Bug #5589
Log of debugging messages is enabled in non-debugging builds
100%
Description
The message facility is supposed, by art
prescription, to disable the dispatch of debug messages in production builds (prof
, opt
).
Currently this dispatch is enabled in all cases.
This can cause slow-down (in some cases, a severe one).
Following art
prescriptions will lead to a general speed up of the code (mileage varies greatly!) and less ability of debug logging in production builds.
History
#1 Updated by Erica Snider almost 7 years ago
- Status changed from New to Assigned
#2 Updated by Gianluca Petrillo almost 7 years ago
- % Done changed from 0 to 80
The LOG_DEBUG
macro, defined in messagefacility
package, is disabled when in production mode (in our case, prof
and opt
).
It relies on the standard macro NDEBUG
: if the latter is defined, LOG_DEBUG
is (close to?) a no-op.
The standard macro NDEBUG
is also the one determining whether the assert
macro is enabled or not.
For that reason and some questionable code practices (#5174), NDEBUG
was forcibly deactivated in most of LArSoft, causing LOG_DEBUG
to come back alive.
The fact that LOG_DEBUG
is honoured is usually not seen, because normally the debug log stream is dropped anyway.
But it is felt, because before dropping it, the message is fully computed.
The most spectacular example is in LArG4
module, where LOG_DEBUG
appears in a inner loop called tens of millions of times per event.
#3 Updated by Gianluca Petrillo almost 7 years ago
Committed a fix aimed to deactivate LOG_DEBUG
macro for non-production builds (the same ones where NDEBUG
would be normally set).
This is a temporary fix: once issue #5174 is fixed, both this change and the removal of NDEBUG
will go.
Now LOG_DEBUG
does not emit messages anymore unless using the debug
qualifier, regardless the verbosity level configured in FCL files.
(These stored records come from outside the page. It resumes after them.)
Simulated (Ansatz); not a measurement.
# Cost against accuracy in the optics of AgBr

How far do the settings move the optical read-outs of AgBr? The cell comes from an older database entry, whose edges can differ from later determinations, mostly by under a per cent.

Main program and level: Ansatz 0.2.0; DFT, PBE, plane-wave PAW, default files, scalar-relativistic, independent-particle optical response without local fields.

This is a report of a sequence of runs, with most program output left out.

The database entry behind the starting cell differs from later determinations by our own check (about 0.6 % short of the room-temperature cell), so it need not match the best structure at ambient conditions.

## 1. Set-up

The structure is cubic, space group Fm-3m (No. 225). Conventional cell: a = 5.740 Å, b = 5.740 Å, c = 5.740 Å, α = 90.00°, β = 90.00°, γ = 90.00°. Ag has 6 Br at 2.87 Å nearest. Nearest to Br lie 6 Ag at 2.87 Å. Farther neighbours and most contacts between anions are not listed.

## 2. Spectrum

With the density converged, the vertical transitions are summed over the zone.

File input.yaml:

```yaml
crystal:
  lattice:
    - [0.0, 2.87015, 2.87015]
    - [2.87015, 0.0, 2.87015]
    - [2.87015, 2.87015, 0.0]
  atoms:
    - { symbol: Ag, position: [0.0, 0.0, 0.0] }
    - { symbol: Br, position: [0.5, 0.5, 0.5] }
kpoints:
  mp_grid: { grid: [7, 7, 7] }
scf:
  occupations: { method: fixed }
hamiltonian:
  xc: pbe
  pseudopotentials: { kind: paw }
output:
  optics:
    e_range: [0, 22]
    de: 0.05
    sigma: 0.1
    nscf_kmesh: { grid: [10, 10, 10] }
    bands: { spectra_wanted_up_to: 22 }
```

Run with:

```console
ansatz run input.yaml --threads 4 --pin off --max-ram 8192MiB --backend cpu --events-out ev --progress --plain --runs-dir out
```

This was the intended behaviour per art
directions, and it can yield relevant improvements to execution speed.
If you really, really want debug information in a non-debug build, you can still use mf::LogDebug
, adding the file and line number information by hand:
::mf::LogDebug("MyDebug", __FILE__, __LINE__) << "this message is too important to be skipped";
(I haven't checked this line, it's just to give the idea).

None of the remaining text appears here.